Mistral 7B

Download PDF

Mistral 7B

Metadata

Compute Setup

The paper does not list the exact training hardware, total training tokens, optimizer, or batch size. It thanks CoreWeave for cluster help and CINECA/EuroHPC Leonardo for resources, but it does not name an accelerator model. Under the project rule, the hardware setting should therefore be inferred only at the era/toolchain level: a 2023 CUDA GPU training and serving environment in the A100/H100 generation, because the paper depends on FlashAttention, xFormers, vLLM, and cloud deployment paths on AWS, GCP, and Azure. The exact device count and training duration are unsupported by the local source and should not be filled in.

The paper is much more concrete about inference-time structure. Mistral 7B is a 7B-parameter Transformer with dimension 4,096, 32 layers, 32 attention heads, head dimension 128, hidden dimension 14,336, 8 key/value heads, vocabulary size 32,000, context length 8,192, and sliding-window size 4,096. The reference implementation is designed for local or cloud deployment using vLLM and SkyPilot. The architecture is therefore documented primarily as a serving-efficient 7B model rather than as a fully disclosed pretraining run.

Bottleneck

Mistral's bottleneck is serving long-context dense Transformers under latency and memory constraints. During autoregressive decoding, key/value cache memory grows with the number of generated or prefetched tokens, and each new token must attend over available prior context. The paper states that vanilla attention has quadratic operation count in sequence length and that inference suffers higher latency and lower throughput as cache availability shrinks.

The practical bottleneck is not simply "7B is small." A small model must still keep enough quality to replace larger public baselines, and it must do so while maintaining throughput for real-time applications. The paper specifically links grouped-query attention to faster decoding, lower memory requirement, larger batch sizes, and higher throughput. Sliding-window attention targets the long-context side: it bounds local attention while allowing information to move forward across layers.

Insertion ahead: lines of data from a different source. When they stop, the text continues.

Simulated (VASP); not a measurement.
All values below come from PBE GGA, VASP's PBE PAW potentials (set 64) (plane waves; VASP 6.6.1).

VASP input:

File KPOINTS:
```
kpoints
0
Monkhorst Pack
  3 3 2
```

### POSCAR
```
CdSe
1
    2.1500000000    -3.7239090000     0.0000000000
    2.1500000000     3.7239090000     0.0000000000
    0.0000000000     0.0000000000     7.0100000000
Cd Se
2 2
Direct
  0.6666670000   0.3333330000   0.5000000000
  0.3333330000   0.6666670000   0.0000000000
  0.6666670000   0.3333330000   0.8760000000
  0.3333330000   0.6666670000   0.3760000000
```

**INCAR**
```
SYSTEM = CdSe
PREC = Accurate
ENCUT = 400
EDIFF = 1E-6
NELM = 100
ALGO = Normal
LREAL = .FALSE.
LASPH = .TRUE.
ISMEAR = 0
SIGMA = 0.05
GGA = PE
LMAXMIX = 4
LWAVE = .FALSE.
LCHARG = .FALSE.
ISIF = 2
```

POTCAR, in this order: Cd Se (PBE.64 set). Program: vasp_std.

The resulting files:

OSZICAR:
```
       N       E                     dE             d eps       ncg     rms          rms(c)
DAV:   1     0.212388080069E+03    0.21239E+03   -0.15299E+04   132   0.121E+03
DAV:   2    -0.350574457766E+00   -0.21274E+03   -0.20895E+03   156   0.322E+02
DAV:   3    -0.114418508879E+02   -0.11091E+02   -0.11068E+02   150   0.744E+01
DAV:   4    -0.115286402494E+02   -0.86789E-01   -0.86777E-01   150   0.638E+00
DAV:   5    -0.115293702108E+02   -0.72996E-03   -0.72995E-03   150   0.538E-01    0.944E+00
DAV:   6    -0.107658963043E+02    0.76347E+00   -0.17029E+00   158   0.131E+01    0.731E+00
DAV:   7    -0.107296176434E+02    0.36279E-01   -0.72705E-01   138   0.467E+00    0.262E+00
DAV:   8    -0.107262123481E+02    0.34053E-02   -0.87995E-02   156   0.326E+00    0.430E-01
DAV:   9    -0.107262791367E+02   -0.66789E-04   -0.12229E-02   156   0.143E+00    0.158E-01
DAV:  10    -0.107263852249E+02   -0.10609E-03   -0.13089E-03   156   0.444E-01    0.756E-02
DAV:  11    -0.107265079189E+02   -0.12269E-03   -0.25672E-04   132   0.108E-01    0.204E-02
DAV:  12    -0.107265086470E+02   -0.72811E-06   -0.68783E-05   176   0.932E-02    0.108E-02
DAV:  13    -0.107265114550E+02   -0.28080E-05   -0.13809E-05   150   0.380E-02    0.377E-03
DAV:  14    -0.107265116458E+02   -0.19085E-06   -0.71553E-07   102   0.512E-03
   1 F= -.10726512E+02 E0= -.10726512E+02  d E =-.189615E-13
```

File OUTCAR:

The inference-memory arithmetic supports that framing. BF16 weights for a 7B model are about 14 GB. With 32 layers, 8 KV heads, head dimension 128, and an 8192-token full-context cache, batch-1 KV cache would be about 1.1 GB; at batch 32 it would be about 34 GB, larger than the weights. The rolling sliding-window cache is therefore not cosmetic: it ties cache growth to the 4096-token window, roughly halving the configured 8192-token cache and preventing unbounded growth on longer prompts.

Knowledge capacity remains a separate compute bottleneck. The authors' "equivalent model size" discussion says Mistral 7B behaves like a much larger Llama 2 model on reasoning/comprehension/STEM, but the compression rate is lower on knowledge benchmarks, plausibly because a 7B model has limited parameter memory for storing facts.

Method Adaptation

Mistral adapts the Transformer around inference IO. Grouped-query attention keeps 32 query heads but only 8 key/value heads. That reduces the amount of KV data that must be stored and read during decoding, which is exactly the pressure point for batched serving. It is a memory-bandwidth and cache-size optimization, not just a parameter-count reduction.

Sliding-window attention sets a window size W = 4096. Each token attends to at most W tokens from the previous layer, but because the model has stacked layers, information can move forward by up to W tokens per layer. With 32 layers, the paper gives a theoretical attention span of about 131K tokens, while the configured context length remains 8192. In practice, this trades global all-to-all attention for bounded local attention plus layerwise propagation.

The serving implementation follows from that structure. A rolling buffer cache stores keys and values at position i mod W, so cache size stops growing once the sequence exceeds the window. For a 32K-token sequence, the paper reports an 8x cache-memory reduction without quality impact. Long prompts are handled with chunked prefill: the prompt is processed in smaller chunks, often the window size, with attention over the current chunk and cache rather than over the entire prompt at once. The paper also reports that changes to FlashAttention and xFormers produce a 2x speed improvement over vanilla attention for a 16K sequence with W = 4096.

Evidence

The architecture table is the main compute evidence: 32 heads, 8 KV heads, 4096 sliding window, and 8192 context. The paper gives two direct efficiency results: 2x speed improvement at 16K sequence length from FlashAttention/xFormers changes, and 8x KV-cache memory reduction at 32K from the rolling buffer cache.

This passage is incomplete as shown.